Summary: In this short article we look at why Hadoop MapReduce is considered a necessary foundation of an agile Enterprise Data Analytics platform.
In this short article we look at why Hadoop MapReduce is considered a necessary foundation of an agile Enterprise Data Analytics platform.
Earlier this week I spoke with an Enterprise data analytics platform manager within a financial services organisation. He shared some of the operational challenges that his team faces and expressed a strong desire for the data analytics platform to provide the same levels of agility that the business has come to expect from development teams. Agile software development has been a focus of software developers since it was first introduced as part of the Agile Manifesto in 2001. An agile development process is based on iterative and incremental development, whereby the solution and requirements evolve throughout the lifetime of a software development project. The agile development model replaced the earlier waterfall software development model, a model that relies on detailed requirements to be known upfront and development flows on through a series of well defined stages. An agile development model brings a number of advantages including accelerating delivery of business value, continuous realignment with evolving business needs, increased and more accurate visibility to the business, improved quality and reducing the risk of failure.
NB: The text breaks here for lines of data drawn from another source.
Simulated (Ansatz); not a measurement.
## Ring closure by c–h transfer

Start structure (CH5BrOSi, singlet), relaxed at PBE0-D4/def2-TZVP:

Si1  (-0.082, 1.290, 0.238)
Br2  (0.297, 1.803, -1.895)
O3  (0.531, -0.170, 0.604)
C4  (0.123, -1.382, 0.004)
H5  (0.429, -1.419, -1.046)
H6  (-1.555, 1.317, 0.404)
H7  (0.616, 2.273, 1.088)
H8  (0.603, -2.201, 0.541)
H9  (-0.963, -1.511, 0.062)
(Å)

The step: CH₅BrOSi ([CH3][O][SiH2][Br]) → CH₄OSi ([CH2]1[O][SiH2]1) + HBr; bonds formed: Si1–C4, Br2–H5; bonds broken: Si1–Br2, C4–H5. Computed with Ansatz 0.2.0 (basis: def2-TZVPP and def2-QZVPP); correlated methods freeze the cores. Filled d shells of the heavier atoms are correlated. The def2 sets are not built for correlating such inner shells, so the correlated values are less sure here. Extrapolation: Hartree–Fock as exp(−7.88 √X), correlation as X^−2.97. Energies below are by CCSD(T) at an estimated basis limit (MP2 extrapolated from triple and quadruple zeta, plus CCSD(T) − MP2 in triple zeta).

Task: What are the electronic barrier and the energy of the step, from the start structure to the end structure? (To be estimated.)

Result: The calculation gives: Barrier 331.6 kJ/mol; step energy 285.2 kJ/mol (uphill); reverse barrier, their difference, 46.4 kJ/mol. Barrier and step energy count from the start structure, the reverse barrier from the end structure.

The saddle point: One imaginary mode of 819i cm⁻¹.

Let us consider how agility has in part fuelled the adoption of NoSQL databases. NoSQL databases have two main advantages over traditional Relational DataBase Management Systems (RDBMS) ; they are far easier to scale and do not require a schema to be associated with each table before data is stored. RDBMS are and will continue to be very important for a number of reasons - refer to "Why do we need relational database management?" systems for a good summary. Not withstanding the limitations of performing higher order functions on data stored within a NoSQL database, they do provide a great deal of agility. For example, if during an agile development process, the business requirements evolve and result in particular table needing to store additional fields, then in a NoSQL database, there is no need to modify a schema because it does not exist.
So how does Hadoop MapReduce provide agility within an Enterprise data analytics platform? The first thing to consider is the platform will be used by a number of different internal customers. In a large Enterprise organisation, a number of data products or services are often built on top of the data analytics platform. While some of them may be well understood during the planning and architecture stage, the majority will exist at some point in the future. How can you possibly design a platform that will support higher order services that you as yet have no requirements for? This plays to Hadoop MapReduce's strength as the Swiss Army knife of the distributed computing world. While it may not be the best tool for any one purpose, it does everything good enough. This tradeoff between agility vs performance allows data platform teams to remain nimble and flexible in supporting the business while doing so in a cost efficient and performant manner.